ASU faculty senate votes to ban most student-professor relationships
The University Senate, which represents ASU's faculty, voted Monday in favor of a new student and faculty relationship policy, which would completely ban instructors from dating a student who they might teach, oversee and advise.
The current policy prohibits faculty from having a romantic or sexual relationship with a student who is “currently enrolled in a course being taught by the faculty member or graduate assistant or whose performance is currently being supervised or evaluated by the faculty member or graduate student.”
Students and alumni including Jasmine Lester, who traveled to Washington, D.C., in summer 2013 to campaign for federal attention to sexual misconduct at ASU, contend that it didn't go far enough. Since graduating in December 2011, Lester has dedicated herself to helping other students who've had relationships with professors.
Tempe Undergraduate Student Government President Cassidy Possehl said the policy is a good move that will benefit students.
“This new revision is a well-intentioned step in the right direction,” Possehl said. “We must be able to at least trust our professors, our advisers.”
Tempe Senate President Cynthia Tompkins chaired the ad hoc task force created to revise the current policy and study the amorous relationship policies of other colleges.
Tompkins found some universities believed adults should be allowed to do what they wanted and others had zero-tolerance policies.
Senate president and chair of the University Academic Council Helene Ossipov said ASU’s new policy is somewhere in the middle.
“I think it's a good thing, because it makes clear the boundaries between faculty and students,” Ossipov said. “The previous policy was pretty narrow, extremely narrow. All that it said was that you could not date someone who was in your class so conceivably, a faculty member could hand in the grades in the morning and call up a student in the evening and go out."
Human Communication professor Bob McPhee said he knows of at least two graduate student-faculty relationships, one that ended in the student failing to get their degree and another that ended in alcoholism.
The new policy notes the power imbalance that exists in student-faculty relationships and establishes the need for faculty to conduct themselves in a professional way around students.
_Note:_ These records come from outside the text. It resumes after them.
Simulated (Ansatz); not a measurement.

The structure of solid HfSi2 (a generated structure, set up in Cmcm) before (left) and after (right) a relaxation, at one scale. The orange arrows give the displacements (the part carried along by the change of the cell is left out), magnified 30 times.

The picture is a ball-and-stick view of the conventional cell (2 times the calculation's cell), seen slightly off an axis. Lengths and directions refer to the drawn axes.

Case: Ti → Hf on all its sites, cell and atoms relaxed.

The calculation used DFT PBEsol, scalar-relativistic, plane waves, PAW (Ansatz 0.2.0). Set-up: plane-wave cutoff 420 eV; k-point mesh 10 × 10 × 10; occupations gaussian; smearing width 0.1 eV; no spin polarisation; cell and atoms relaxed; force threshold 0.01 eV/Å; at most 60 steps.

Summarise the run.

“Any time a professor creates a relationship with a student, like any other romantic relationship, it's impossible to predict the future,” McPhee said. “Once the student graduates, then perhaps it's OK.”
The only exception to the policy applies to marriages, domestic partnerships or a relationship between a student and faculty member who began their relationship before the student was enrolled or the faculty member joined the faculty of the university.
In these situations, the faculty member would still be prohibited from “evaluating the academic performance of that student or employing that student at this university.”